Plaintiff seeks $3,116.25 in damages on his AMWA claim, which mandates treble damages for the failure to pay Arizona's minimum wage. A.R.S. § 23-364(G). These damages are capable of mathematical calculation-75 (the number of unpaid hours Plaintiff worked) multiplied by $13.85 (Arizona's minimum wage), multiplied again by 3 (for treble damages) totals $3,116.25. (Doc. 11 at 9.) Plaintiff is awarded these damages, for which all Defendants are jointly and severally liable.

Turning to his FLSA claim, Plaintiff notes that his AMWA recovery “engulfs [his] federal minimum wage damages.” (Id. at 9.) This is consistent with case law suggesting that damages cannot be recovered when they are “engulfed by larger statutory awards.” Ignacio Xalamihua, Plaintiff, v. GGC Legacy Janitorial Servs. LLC, 2023 WL 8891393, *5 (D. Ariz. 2023); see also Sao v. Pro-Tech Prod. Inc., 2019 WL 6909566, *8 (D. Ariz. 2019) (deferring award of FLSA damages pending resolution of AMWA and AWA claims because any larger award would need to “factor in the FLSA damages”).
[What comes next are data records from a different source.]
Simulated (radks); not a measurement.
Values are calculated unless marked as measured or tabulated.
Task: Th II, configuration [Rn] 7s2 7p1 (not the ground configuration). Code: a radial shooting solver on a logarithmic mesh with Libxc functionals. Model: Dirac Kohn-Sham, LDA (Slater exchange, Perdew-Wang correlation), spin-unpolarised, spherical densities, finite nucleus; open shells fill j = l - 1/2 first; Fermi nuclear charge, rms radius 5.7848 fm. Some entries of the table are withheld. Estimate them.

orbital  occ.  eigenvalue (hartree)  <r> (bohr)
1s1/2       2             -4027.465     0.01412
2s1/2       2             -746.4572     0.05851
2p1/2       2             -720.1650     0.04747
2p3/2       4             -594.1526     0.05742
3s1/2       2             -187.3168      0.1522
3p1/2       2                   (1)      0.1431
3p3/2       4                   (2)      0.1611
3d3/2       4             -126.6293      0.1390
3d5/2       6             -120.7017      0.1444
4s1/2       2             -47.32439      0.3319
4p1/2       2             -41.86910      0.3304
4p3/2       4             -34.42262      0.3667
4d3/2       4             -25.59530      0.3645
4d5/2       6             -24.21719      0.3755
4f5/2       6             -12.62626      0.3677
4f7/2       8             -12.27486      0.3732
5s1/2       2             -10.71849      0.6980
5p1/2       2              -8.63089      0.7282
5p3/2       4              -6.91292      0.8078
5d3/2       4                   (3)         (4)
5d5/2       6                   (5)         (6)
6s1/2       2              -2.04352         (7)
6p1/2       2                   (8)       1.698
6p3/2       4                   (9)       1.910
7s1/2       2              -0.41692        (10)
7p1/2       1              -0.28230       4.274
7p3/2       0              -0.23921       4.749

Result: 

Finally, AWA provides that “[w]hen an employee is discharged from the service of an employer, he shall be paid wages due him within seven working days or the end of the next regular pay period, whichever is sooner.” A.R.S. § 23-353(A). If an employer “fails to pay any wages due any employee” in violation of the Act's provisions, “the employee may recover in a civil action against an employer or former employer an amount that is treble the amount of the unpaid wages.” A.R.S. § 23-355(A). Plaintiff notes that his unpaid wages total $1,350 (i.e., 75 hours multiplied by $18/hour) and contends that this sum “must be trebled to $4,050 under A.R.S. § 23-355.” (Doc. 11 at 9.)

The treble damages provision of A.R.S. § 23-355 is discretionary. Swanson v. Image Bank, Inc., 77 P.3d 439, 443 (Ariz. 2003) (“Under the plain language of the statute, the award of treble damages for the bad-faith withholding of wages is discretionary with the court.”); Crum v. Maricopa Cnty., 950 P.2d 171, 173 (Ariz.Ct.App. 1997); see also Rosen v. Fasttrak Foods LLC, 2021 WL 2981590, *4 (D. Ariz. 2021) (“The Court possesses wide discretion in determining whether to award treble damages under § 23355.”). “The treble damage remedy is a punitive measure that is warranted when employers seek to delay payment without reasonable justification or to defraud employees of wages earned” and “is appropriate only when an employer withholds wages unreasonably and in bad faith.” Swanson v. Image Bank, Inc., 43 P.3d 174, 183 (Ariz.Ct.App. 2002), aff'd in part, vacated in part, 77 P.3d 439 (cleaned up).

Because Plaintiff's declaration provides no indication why Defendants withheld his wages, it does not support the conclusion that the withholding was done “unreasonably and in bad faith.” Id. The allegations in the complaint are also insufficient. It appears that Plaintiff was properly paid for his work in April 2023, May 2023, June 2023, and July 2023, but then something happened in August 2023 that resulted in Plaintiff not being paid for his final two weeks of work. There is no indication whether there was any dispute over his wages or his work or why Plaintiff waited several months to file suit. Given Plaintiff's failure to submit evidence (or even allege in a non-conclusory way) that the withholding of wages was done unreasonably and in bad faith, the Court declines to award treble damages.

Without trebling, Plaintiff's AWA damages are $1,350. That sum, like Plaintiff's damages under the FLSA, is engulfed by Plaintiff's larger AMWA award.

Therefore, the total damages awarded are $3,116.25, for which all Defendants are jointly and severally liable.

Accordingly, IT IS ORDERED that Plaintiff's motion for default judgment (Doc. 14) is granted as to liability and granted in part and denied in part as to damages. A separate judgment shall issue, after which the Clerk shall terminate this action.

IT IS FURTHER ORDERED that within 14 days after entry of judgment, Plaintiff may file a motion for attorneys' fees. Any such request must comply with LRCiv 54.2.


Summaries of

Alvarez v. Talaveras Renovations LLC

United States District Court, District of Arizona
Feb 16, 2024
No. CV-23-02654-PHX-DWL (D. Ariz. Feb. 16, 2024)
Case details for

Alvarez v. Talaveras Renovations LLC

Case Details

Full title:Daniel Alvarez, Plaintiff, v. Talaveras Renovations LLC, et al.…

Court:United States District Court, District of Arizona

Date published: Feb 16, 2024

Citations

No. CV-23-02654-PHX-DWL (D. Ariz. Feb. 16, 2024)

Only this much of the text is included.